Their role in war and work

The highland pony's role in work

  • Working Highland

    Working Highland

Highland ponies have always been regarded as utility animals. For generations they served as pack and pannier carriers and were also ideally suited to all kinds of farm work, from ploughing the fields and carrying the crofters to market, to bringing home the peat across treacherous and boggy ground. Although mechanization has largely ousted the ponies from these traditional tasks, some are still used for light carting, row-crop work, and by cattlemen and shepherds on the hills. They are also used quite widely for forestry, dragging thinnings out of steep or soft ground, and for carrying bundles of young trees for planting to sites where motor vehicles cannot go.

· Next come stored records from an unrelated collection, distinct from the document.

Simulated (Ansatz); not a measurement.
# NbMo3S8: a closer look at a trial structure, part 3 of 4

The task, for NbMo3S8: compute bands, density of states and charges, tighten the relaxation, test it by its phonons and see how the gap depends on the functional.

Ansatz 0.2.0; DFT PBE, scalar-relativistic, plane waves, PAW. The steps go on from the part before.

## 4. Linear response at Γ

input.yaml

The highland pony's role in war

  • An impressive Highland mane

    An impressive Highland mane

The history of the Scottish Highlands was never peaceful, and it is likely that the ponies were used by the warring clans, so it seems appropriate that numbers of them served in the Army, even as recently as the Second World War, when they were with the Lovat Scouts. At one time troops mounted on Highland ponies formed part of the Scottish Horse raised by the Dukes of Atholl and were present in Edinburgh on the occasion of the King's visit in 1903. For many years Highland ponies have been associated with the sports of stalking and shooting. The ponies' great strength and their natural sure-footedness assures their continued demand for carrying sportsmen up the Scottish hills and carrying stags weighing up to sixteen stones (with a special saddle, itself a considerable weight) down those same rough, precipitous hills.

Royal life

The value of these ponies as a means of seeing the beautiful Scottish mountains has been appreciated at least since the days of Queen Victoria. In "Life in the Highlands" the Queen describes a September day in 1842 when she and Prince Albert were the guests of the Duke of Atholl at Blair Castle: "We set off on ponies to go up one of the hills, Albert riding the dun pony and I the grey, attended only by Sandy McAra in the Highland dress. We went out the back way across the ford, Sandy leading my pony and Albert following closely, the water reaching above Sandy's knees". This charming picture suggests that the Queen enjoyed what has now become one of the most popular forms of sporting holidays - pony trekking - and it is surely no coincidence that the first trekking centre was founded in Scotland, using Highland ponies. This was at Newtonmore in Inverness-shire, where the late Mr Ewen Ormiston started a trekking centre in 1952.